Further information: Islamic Golden Age

Ibn Khaldun's Muqaddima distinguishes between sedentary Muslims who used to be nomadic Arabs and the Bedouin nomadic Arabs of the desert. He used the term "formerly-nomadic" Arabs and refers to sedentary Muslims by the region or city they lived in, as in Egyptians, Spaniards and Yemenis. [20] The Christians of Italy and the Crusaders preferred the term Saracens for all the Arabs and Muslims of that time. [21] The Christians of Iberia used the term Moor to describe all the Arabs and Muslims of that time.[22]

Arabs of Central Asia

Further information: History of Arabs in Afghanistan

Most Arabs of Central Asia are fully assimilated with local populations, and call themselves the same as locals (e.g. Kazakhs, Tajiks, Uzbeks).[23] In order to notice their Arab origin they have a special term: Sayyid, Khoja or Siddiqui.[24]

Banu Hilal in North Africa, 1046AD

The Banu Hilal was an Arabian tribal confederation, organized by the Fatimids. They struck in Libya, reducing the Zenata Berbers (a clan that claimed Yemeni ancestry from pre-Islamic periods) and small coastal towns, and Arabizing the Sanhaja berber confederation. The Banu Hilal eventually Settled modern (Morocco and Algeria) and subdued Arabized the Sanhaja by the time of Ibn Khaldun.

Banu Sulaym in North Africa, 1049AD

The Banu Sulyam is another Bedouin tribal confederation from Nejd which followed through the trials of Banu Hilal and helped them defeat the Zirids in the Battle of Gabis in 1052 AD, and finally took Kairuan in 1057 Ad. The Banu Sulaym mainly settled and completely Arabized Libya.

Banu Kanz Nubia/Sudan, 11th-14th century

A branch of the Rabi'ah tribe settled in north Sudan and slowly Arabized the Makurian kingdom in modern Sudan until 1315 AD when the Banu Kanz inherited the kingdom of Makuria and paved the way for the Arabization of the Sudan, that was completed by the arrival of the Jaalin and Juhayna Arab tribes.
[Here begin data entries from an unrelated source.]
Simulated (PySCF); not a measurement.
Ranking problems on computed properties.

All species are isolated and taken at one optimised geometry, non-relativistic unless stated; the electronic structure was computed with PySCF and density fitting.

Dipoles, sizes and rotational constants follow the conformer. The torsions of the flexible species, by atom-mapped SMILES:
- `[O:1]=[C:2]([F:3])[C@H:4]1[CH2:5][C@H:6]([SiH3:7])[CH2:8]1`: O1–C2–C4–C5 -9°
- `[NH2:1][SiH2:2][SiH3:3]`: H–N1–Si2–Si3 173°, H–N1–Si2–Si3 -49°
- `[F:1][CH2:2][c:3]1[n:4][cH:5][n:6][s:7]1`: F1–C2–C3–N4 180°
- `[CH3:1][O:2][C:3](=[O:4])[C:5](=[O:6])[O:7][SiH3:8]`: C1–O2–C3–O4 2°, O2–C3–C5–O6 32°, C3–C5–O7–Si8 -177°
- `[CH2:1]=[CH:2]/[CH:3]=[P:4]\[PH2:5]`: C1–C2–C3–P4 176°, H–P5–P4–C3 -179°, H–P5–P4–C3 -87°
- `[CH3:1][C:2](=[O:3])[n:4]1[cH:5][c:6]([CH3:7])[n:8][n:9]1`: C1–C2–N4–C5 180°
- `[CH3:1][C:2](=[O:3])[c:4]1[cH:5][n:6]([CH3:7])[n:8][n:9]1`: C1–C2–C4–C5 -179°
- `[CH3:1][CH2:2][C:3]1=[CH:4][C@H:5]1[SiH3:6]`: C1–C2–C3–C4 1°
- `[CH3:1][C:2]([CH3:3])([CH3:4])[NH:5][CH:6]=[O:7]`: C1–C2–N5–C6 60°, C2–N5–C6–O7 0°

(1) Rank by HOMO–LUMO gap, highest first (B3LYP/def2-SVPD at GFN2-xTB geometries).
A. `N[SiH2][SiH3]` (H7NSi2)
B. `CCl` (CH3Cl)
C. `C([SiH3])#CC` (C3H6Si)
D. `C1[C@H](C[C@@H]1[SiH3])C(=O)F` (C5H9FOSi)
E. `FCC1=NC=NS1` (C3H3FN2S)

Banu Hassan Mauritania 1644-1674AD

The Banu Maqil is a Yemeni nomadic tribe that settled in Tunisia in the 13th century. The Banu Hassan a Maqil branch moved into the Sanhaja region in whats today the Western Sahara and Mauritania, they fought a thirty years war on the side of the Lamtuna Arabized Berbers who claimed Himyarite ancestry (from the early Islamic invasions) defeating the Sanhaja berbers and Arabizing Mauritania.

Tribal genealogy

Syrian Bedouin with family, 1893
Syrian Bedouin with family, 1893

Medieval Arab genealogists divided Arabs into three groups:

  • "Ancient Arabs", tribes that had vanished or been destroyed, such as 'Ad and Thamud, often mentioned in the Qur'an as examples of God's power to destroy wicked peoples.
  • "Pure Arabs" of South Arabia, descending from Qahtan. The Qahtanites (Qahtanis) are said to have migrated the land of Yemen following the destruction of the Ma'rib Dam (sadd Ma'rib).
  • The "Arabized Arabs" (musta`ribah) of center and North Arabia, descending from Ishmael son of Abraham.

Religions

See also: Arabic-speaking Christians
Christian martyr Saint Abo, the patron saint of Tbilisi.
Christian martyr Saint Abo, the patron saint of Tbilisi.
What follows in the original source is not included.